On this issue, Trump is closer to Putin than to his own intelligence agencies.

Russian President Vladimir Putin answers a question at the St. Petersburg International Economic Forum on Friday. Putin has ridiculed the U.S. focus on Russian ambassador’s contacts with members of President Donald Trump’s team, saying that the envoy was only doing his job. CREDIT: AP Photo/Dmitry Lovetsky
Russian President Vladimir Putin answers a question at the St. Petersburg International Economic Forum on Friday. Putin has ridiculed the U.S. focus on Russian ambassador’s contacts with members of President Donald Trump’s team, saying that the envoy was only doing his job. CREDIT: AP Photo/Dmitry Lovetsky

Collusion can happen right out in the open.

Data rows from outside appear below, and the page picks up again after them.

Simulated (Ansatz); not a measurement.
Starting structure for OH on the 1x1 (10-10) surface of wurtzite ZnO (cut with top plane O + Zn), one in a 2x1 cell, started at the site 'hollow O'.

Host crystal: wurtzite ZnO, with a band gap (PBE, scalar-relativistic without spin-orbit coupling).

During a forum hosted by NBC’s Megyn Kelly on Friday, Russian President Vladimir Putin adopted a talking point from President Donald Trump to dismiss the U.S. intelligence community’s conclusion that Russian hackers attacked Democratic targets as part of a state-orchestrated effort to meddle in the presidential election on Trump’s behalf.

“Your girl that is 3-years-old can perpetrate such an attack,” Putin told Kelly (via a translator). “These specialists can invent anything, and then they will blame someone else… The problem is inside the American policy. The Trump team [was] more efficient during the electoral campaign.”

Putin’s comment about a child being just as capable of carrying out hacks as a “specialist” echoes what Trump himself said about cyberattacks during the first presidential debate with Hillary Clinton.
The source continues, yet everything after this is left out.